Pages: [1]
  Print  
Author Topic: MySQL, PDFs and text mining  (Read 4440 times)
Patrick
Guest
« on: November 28, 2008, 05:41:18 PM »

Yep,
 
I know it's a bit a weird title but here comes the origin of it. I got a rather large repository of documents (most PDFs, some HTMLs and some TXT files) and they are stored within a database (yes, a single field of every record of my table contains a whole PDF besides some fields describing the doctype, language, origin and a label). The reason that a database keeps the files instead of a filesystem is given by the fact that we want to enable access from outside to the files using some simple PhP files.
This database will contain a the end also some properties gathered with RM concerning these PDFs...
 
 
However, we want also to explore all PDFs and look which are 'familiar' and which are not (yes, using RM and the WVTool thus).
The problem now is this:
1/ Accessing a MySQL database from within RM is a piece of cake (thank you RM-developpers!), saying which field to pick as well.
2/ Using the WVTool on a directory of PDFs is easy as well
 
But... is there a way to forward the MySQL stream (containing the PDFs actually) to the TextInput Method of the WVTool and make the WVTool use these fields of the different records as files ? Or do I need to use another method than TextInput to perform this task.
 
Thus in summary: how can I replace the directory or URL input option by a kind of ExampleSet input option ?
 
BTW, I'm working on a Linux FC8 system if this can help to solve/circumvent this problem.
All help is greatly appreciated.
 
(A possible solution will be to start from PDFs on a filesystem and load them together with the gathered data into the MySQL database using RM, but I want to avoid this solution, because we are working in a project with different teams, some offer the data (PDFs, TXTs, ..), I'm doing the text mining, and still others will use the outcome. Hence a web-accessible database is to be preferred over a file-system...)
 
Best,
Patrick
Logged
Tobias Malbrecht
Global Moderator
Sr. Member
*****
Posts: 293



WWW
« Reply #1 on: November 28, 2008, 05:44:15 PM »

Hi Patrick,

But... is there a way to forward the MySQL stream (containing the PDFs actually) to the TextInput Method of the WVTool and make the WVTool use these fields of the different records as files ? Or do I need to use another method than TextInput to perform this task.
 
Thus in summary: how can I replace the directory or URL input option by a kind of ExampleSet input option ?
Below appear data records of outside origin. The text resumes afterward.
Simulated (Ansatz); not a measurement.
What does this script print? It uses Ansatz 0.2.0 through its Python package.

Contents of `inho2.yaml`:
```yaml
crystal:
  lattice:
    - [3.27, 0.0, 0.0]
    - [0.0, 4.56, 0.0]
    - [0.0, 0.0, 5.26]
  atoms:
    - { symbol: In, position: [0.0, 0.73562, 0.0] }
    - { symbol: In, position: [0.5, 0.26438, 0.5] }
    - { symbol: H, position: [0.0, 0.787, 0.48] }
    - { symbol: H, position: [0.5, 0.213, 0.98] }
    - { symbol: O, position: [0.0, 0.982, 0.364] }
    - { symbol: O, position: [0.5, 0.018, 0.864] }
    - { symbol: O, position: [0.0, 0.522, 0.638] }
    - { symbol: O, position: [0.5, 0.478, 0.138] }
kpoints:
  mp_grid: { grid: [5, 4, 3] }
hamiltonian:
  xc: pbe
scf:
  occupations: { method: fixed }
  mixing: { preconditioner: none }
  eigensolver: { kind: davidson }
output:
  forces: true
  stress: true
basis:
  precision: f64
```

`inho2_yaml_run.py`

well, the answer is quite simple. Simply load the data into RM from the database. Check that your attributes containing the texts are loaded as string attributes. Then use the StringTextInput operator.

Hope that helps,
Tobias
Logged

Tobias Malbrecht
Director of Product Marketing
RapidMiner
pdemaziere
Newbie
*
Posts: 2


« Reply #2 on: November 30, 2008, 10:03:39 AM »

Hello Tobias,

It still won't work, I get an error when I try what you suggest.
Here's the XML of RM:
<operator name="Root" class="Process" expanded="yes">
    <operator name="DatabaseExampleSource" class="DatabaseExampleSource">
        <parameter key="database_url"   value="jdbc:mysql://localhost:3306/test_rapid"/>
        <parameter key="id_attribute"   value="ID"/>
        <parameter key="label_attribute"   value="DocName"/>
        <parameter key="query"   value="SELECT `ID`, `Doc`, `DocName` FROM `Documents`"/>
        <parameter key="string_attribute"   value="Doc"/>
        <parameter key="username"   value="root"/>
    </operator>
    <operator name="StringTextInput" class="StringTextInput" expanded="yes">
        <parameter key="default_content_encoding"   value="utf-8"/>
        <parameter key="default_content_language"   value="english"/>
        <parameter key="default_content_type"   value="pdf"/>
        <parameter key="id_attribute_type"   value="long"/>
        <parameter key="vector_creation"   value="TermFrequency"/>
        <operator name="StringTokenizer" class="StringTokenizer">
        </operator>
        <operator name="EnglishStopwordFilter" class="EnglishStopwordFilter">
        </operator>
        <operator name="PorterStemmer" class="PorterStemmer">
        </operator>
        <operator name="NGramTokenizer" class="NGramTokenizer">
        </operator>
    </operator>
</operator>


And here's my database scheme:
CREATE TABLE IF NOT EXISTS `Documents` (
  `ID` bigint(20) NOT NULL auto_increment,
  `Doc` longblob NOT NULL,
  `MIME` tinytext collate utf8_unicode_ci NOT NULL,
  `DocName` tinytext collate utf8_unicode_ci NOT NULL,
  PRIMARY KEY  (`ID`)
) ENGINE=MyISAM  DEFAULT CHARSET=utf8 COLLATE=utf8_unicode_ci AUTO_INCREMENT=8 ;

The Doc field contains the PDF itself.

The error I get is:
Error in: StringTextInput (StringTextInput)
The input example set does not contain any attributes with value type string.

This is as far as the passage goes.